Trying to Work in a Twisted System
I've had quite a day today... seems when it rains it pours, just like the salt. The latest little nugget was a possible interaction with a Java-based monitoring toolset that was written by another group in the Bank. I'm sure it's got a lot of potential to monitor Java-based applications and possibly even system processes and scripts, but we ran into a really nasty little side-effect today with a program I wrote that uses a third-party API message bus.
I've had a lot of problems with this particular message bus API - it will seemingly hang on input of a message. I believe that it's related to the socket communications the API is using, but I can't prove that because the vendor won't let me have access to their protocol. But that's not the biggie.
The biggie was that this new monitoring app was put on the production and UAT machines with my software without any word to us as a "heads up". Things started failing and when I couldn't understand why they weren't working, I saw this monitoring package on the box. I killed the monitor and Shazam! everything worked.
While I think monitoring is good, and automated monitoring is really nice, it's got to be zero impact. You can't have a monitoring package that interferes with the normal operation of the application - and given that you can't know how the application works, you need to be very careful about how you communicate with your clients, etc. This package might not be really good, but in this case, we need to be a lot more careful about implementing it in our environment.

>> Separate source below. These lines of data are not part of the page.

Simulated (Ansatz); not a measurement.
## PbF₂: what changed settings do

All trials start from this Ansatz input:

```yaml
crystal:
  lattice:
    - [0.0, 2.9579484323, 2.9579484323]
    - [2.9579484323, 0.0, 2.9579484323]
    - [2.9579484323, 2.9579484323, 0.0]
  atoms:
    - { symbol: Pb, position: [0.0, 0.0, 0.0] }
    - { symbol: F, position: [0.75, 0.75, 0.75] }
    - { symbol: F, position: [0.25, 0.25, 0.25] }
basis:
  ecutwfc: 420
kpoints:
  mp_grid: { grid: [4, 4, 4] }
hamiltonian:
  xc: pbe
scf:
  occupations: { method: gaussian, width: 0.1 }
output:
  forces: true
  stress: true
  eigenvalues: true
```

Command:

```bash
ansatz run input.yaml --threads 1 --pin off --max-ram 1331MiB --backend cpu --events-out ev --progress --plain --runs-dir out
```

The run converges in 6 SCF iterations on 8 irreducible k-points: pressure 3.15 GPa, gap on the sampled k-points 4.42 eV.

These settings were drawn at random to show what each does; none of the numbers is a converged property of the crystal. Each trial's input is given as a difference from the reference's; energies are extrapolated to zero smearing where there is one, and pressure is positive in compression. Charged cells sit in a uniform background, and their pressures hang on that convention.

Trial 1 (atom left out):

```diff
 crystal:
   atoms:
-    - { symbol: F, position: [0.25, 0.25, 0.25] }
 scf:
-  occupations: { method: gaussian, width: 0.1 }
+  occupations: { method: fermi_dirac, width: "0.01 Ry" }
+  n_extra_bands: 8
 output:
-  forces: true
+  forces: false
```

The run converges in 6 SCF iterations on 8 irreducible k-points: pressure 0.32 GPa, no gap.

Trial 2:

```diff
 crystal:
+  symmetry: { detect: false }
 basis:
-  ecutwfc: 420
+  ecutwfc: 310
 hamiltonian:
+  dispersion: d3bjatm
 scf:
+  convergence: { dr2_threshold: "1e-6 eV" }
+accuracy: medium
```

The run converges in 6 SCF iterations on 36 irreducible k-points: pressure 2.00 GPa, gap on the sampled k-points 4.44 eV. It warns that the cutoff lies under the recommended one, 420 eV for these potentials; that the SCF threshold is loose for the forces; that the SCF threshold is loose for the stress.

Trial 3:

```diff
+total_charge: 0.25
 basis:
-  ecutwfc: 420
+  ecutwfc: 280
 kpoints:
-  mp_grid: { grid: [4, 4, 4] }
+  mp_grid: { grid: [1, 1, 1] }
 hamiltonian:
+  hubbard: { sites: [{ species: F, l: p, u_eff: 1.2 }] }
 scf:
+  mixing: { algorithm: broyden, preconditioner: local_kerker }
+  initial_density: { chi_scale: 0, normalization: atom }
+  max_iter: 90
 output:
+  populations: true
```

The twist in the system is that the people that put this monitoring package on the machines didn't bother to tell us what they were doing. They're supposed to be part of the Team working on this system, but they acted more like a bunch of little kids about this issue. They wanted to be able to do something "on their own" and so rather than talk it out and so it safely, they decide to go "joy riding" with the UAT and production systems. If they had done their homework and really checked things out, then this would be fine with me. But they didn't, so it's just another example of their unwillingness to really follow-through and do a good job.